Yes, today, as you will have heard, the Premier League unveiled its fixture list. That is: the order in which the teams – teams which we already knew, remember – will play each other in some month’s time. And on this day, people – not me, but you; I am not one of you – spend some of their time analysing what these fixtures mean. They really do that, in real life.

It’s only at this time of year that I realise just how many people like lists of the order in which events will happen, and just how much they like them. The fact that in a league – almost the definitive characteristic of a league, in fact – all of the teams – which, once again, we knew in advance – play each other an equal number of times, thus rendering the lists just a simple way of organising information for the time being, does not bother them. These lists are even liable to change, but that does not bother them either.

I’ll be honest – as I often can be in these columns – every year this day makes me feel a bit left out. Because I, a man in possession of my senses, simply can’t manage to get excited about the order in which some things will happen at some point in the future. For me, the analysis of football fixtures holds no appeal. I sit there and wonder how and why (you) people can manage to come out with things like ‘Oh, David Moyes has a tough start’ or ‘Oh, Jose Mourinho has a tough start’ and ‘Oh, Manuel Pellegrini has an easy start’ – all relating to the start of the season, of course, because even the hardcore can’t really commit to sifting through these lists to the end. It all feels so alien to me.

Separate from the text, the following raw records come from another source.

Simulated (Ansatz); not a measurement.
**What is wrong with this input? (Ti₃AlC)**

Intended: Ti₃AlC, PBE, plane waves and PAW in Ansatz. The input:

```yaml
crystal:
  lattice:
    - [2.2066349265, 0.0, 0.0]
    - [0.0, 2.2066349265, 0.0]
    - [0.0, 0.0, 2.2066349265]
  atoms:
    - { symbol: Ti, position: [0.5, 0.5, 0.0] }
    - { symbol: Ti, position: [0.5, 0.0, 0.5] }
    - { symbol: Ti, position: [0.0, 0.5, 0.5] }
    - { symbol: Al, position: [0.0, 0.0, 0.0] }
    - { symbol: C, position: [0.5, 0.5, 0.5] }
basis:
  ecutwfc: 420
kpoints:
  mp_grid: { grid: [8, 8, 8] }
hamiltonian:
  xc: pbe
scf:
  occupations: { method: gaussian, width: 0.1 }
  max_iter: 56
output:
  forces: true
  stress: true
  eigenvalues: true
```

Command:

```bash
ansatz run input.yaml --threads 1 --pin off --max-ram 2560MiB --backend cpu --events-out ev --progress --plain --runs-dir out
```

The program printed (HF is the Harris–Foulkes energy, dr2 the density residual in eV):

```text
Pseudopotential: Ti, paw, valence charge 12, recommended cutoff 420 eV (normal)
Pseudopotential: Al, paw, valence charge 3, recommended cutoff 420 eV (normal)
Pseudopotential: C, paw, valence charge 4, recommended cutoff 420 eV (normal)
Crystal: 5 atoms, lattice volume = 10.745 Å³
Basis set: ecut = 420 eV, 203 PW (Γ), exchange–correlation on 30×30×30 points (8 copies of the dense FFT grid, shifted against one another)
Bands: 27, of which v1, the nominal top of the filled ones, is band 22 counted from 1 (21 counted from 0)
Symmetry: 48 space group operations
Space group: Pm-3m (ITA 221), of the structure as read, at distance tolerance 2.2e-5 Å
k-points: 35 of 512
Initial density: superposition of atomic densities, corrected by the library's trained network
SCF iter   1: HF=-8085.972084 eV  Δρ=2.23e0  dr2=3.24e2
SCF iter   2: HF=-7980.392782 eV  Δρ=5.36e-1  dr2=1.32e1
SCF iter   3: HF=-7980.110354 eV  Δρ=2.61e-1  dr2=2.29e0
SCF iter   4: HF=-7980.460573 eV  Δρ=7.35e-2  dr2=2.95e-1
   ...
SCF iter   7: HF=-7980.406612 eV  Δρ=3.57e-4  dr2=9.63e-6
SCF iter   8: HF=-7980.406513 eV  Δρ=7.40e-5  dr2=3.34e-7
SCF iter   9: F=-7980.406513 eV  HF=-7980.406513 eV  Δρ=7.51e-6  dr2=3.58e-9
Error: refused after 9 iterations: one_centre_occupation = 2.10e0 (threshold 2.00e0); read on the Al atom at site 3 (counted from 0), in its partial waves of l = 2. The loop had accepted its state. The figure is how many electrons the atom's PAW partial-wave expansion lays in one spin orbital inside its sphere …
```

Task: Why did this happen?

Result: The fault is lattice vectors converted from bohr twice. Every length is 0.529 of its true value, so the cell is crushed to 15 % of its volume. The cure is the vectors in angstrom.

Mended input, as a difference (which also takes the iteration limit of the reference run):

And I think, if I analyse why it feels alien to me, which I have done today and every other day since this began, and will continue to do forever, it’s because it doesn’t actually make any sense. None at all. You are all entirely unreasonable people for taking part in fixture unveiling day and you deserve to be punished for it.

The defence of fixture lists as an import part of football – as something of value – is that momentum plays a part in deciding how well or badly a team might or might not do in a season. I agree that it does. But the fixture lists, alone, give almost no indication as to where that momentum will be generated. Manchester United play Chelsea and Liverpool in consecutive games very early on this season: what does it tell us? Little-to-nothing, other than the fact that Manchester United play Chelsea and Liverpool in consecutive games very early on this season. If they beat Chelsea they might have momentum and beat Liverpool. But if they lose they might not. Or if they lose to Chelsea they might be desperate and beat Liverpool because of that. Or Liverpool might just be terrible and they’ll beat them because of that.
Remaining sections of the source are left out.